God’s act of love in the person of Jesus has inspired Christians to sacrificial acts of love ever since. It’s the promise of resurrection, that no matter how dark it gets, love has the power to light the night. Love has the power to save the lost. Love has the power to redeem us.
We have been stuck in one long, dark Holy Saturday these past two years. But resurrection is coming. The hope of Christ promises it.
(Re)Turn to Faith
Before wanderings and doubts of adulthood settled in, I stood in line to receive communion with my mom on Easter. The woman guitarist at the country church we attended sang, “Just as I am, without one plea, but that thy blood was shed for me, and that thou bid’st me come to thee, O Lamb of God, I come, I come.”
It seemed we sang those verses 100 times over as I waited for the spongy, dry wafer and the thimbleful of grape juice. I have felt the pull now of that strange mystery who called himself I AM, Love, bidding me come for decades.
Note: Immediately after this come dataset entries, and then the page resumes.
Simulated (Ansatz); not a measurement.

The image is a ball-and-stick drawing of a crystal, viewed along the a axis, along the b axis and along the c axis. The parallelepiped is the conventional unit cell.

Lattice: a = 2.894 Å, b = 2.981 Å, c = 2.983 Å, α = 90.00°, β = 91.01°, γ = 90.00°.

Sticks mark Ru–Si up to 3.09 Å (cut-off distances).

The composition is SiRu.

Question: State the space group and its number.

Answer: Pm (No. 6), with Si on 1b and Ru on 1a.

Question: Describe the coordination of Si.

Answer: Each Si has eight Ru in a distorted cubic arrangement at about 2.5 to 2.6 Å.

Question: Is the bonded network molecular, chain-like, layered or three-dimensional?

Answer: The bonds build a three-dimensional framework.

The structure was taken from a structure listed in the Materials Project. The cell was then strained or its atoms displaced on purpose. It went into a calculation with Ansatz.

From out of our darkness and suffering this spring, Love calls us to expect and look for the wondrous. Love calls us to bear witness against the powers and principalities of darkness. Love calls us to believe we are worthy of love because of the simple fact that we exist and are called God’s children. Love calls us to an active faith, one that goes to the garden alone, one that seeks Jesus even when we thought God was dead in the tomb. Love calls us out of darkness to be makers of peace, lovers of mercy, doers of justice, pursuers of righteousness.
Love calls us to the foot of the cross on Good Friday, to remember all the ways we have betrayed love, broken love, buried love, and burned love. And then love calls us to the empty tomb of Easter Sunday, to rejoice over what love wooed back, healed, resurrected, and caused to rise from the ashes.
No matter where you are on your faith journey, you can clear a path forward to the hope of resurrection this Easter. Make space to hear what the Holy Spirit has for you. Take a walk, sit outside, light a candle, plant some seeds. Simple, quiet moments invite the Spirit in. All you have to do, then, is answer the call, O Lamb of God, I come, I come.